Monday Morning Minute ~ November 5, 2018
We update our WCA Fundamental Conditions Barometer for October and consider what might be driving some of the recent pickup in equity market volatility.
Foreign Conditions Remain Weak
Evidence continues to mount that much of the global economy is coming under pressure. Last week brought news that China’s manufacturing sector worsened in October, along with output in September in South Korea,Japan, and Taiwan. A chill is also taking hold in Europe, evidenced by a halving of the third quarter growth rate, just as inflation is picking up.Emerging markets finished out October with losses, evidencing growing doubts about growth. Our WCA Fundamental Conditions Barometer (graph, below) continued to tread water as a result of these factors. Given the near-50 level for the near-term forecast path of our barometer, tactical ETF allocations remain near neutral with respect to stock vs. bond allocations (versus an overweight position throughout most of 2017 and early 2018).

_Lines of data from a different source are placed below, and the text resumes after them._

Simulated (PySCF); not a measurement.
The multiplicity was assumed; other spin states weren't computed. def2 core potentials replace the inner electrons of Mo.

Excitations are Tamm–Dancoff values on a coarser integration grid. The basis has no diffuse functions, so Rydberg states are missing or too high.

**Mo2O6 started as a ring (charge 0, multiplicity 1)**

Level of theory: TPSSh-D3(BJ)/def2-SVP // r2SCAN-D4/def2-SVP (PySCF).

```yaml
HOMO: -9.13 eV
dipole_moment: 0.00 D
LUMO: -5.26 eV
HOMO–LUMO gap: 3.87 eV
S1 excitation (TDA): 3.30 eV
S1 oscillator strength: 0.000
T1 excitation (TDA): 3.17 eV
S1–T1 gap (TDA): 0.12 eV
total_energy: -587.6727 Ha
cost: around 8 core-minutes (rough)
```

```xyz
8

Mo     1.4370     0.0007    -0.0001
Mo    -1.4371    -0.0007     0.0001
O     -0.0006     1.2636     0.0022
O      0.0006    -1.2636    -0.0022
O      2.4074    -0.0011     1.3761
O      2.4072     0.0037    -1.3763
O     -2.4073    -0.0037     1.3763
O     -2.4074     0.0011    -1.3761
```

Source: Washington Crossing Advisors
What is Behind the Volatility?
The decline in U.S. markets in October is enough to make anyone sit up and think about what might come next. It is natural to wonder if the Dow Jones Industrial Average’s (Dow) 2,400 point slide (about 10%) to 24,400 on October 26 from 26,800 on October 4 could signal the beginning of a more difficult period for stocks. We wrestle with these questions every day and keep coming back to a relatively simple answer, which is to follow our discipline. This discipline focuses on quality, value, and objective and timely analysis of information. During times of market stress, it is important to take a step back, take a look at the numbers, and not be afraid to take an action, but only if our process leads us to conclude some change is necessary.
So what is causing the pickup in volatility? Could it be higher rates? A long overdue tech sector correction? A problem with the outlook for U.S. growth, perhaps tied to upcoming midterm elections? Or are we in the midst of a general, worldwide “flight to quality?”
It is hard to blame October’s rout on rising interest rates, as most rates across the U.S. Treasury curve were little changed throughout the month. A delayed reaction to higher rates throughout the year is possible, but why would the market not have taken notice of higher rates earlier? It is also hard to point to a sharp correction of “high flying” technology, or “FANG,” stocks as the root cause because those stocks did not lose any more during the month than the market overall. We can’t pin the market’s decline on a poor performance by the United States’ economy, either. The Atlanta Federal Reserve (Fed) expects the U.S. economy to grow at an above 3% during the current quarter, and the unemployment rate is at a half-century low — hardly a picture of weakness. Nor can we blame the selloff on domestic midterm elections in the United States because the selloff was seen across every area of the globe. And what about “flight to quality?” If this latest correction was truly a world-wide “risk off” market event, we would expect to see U.S.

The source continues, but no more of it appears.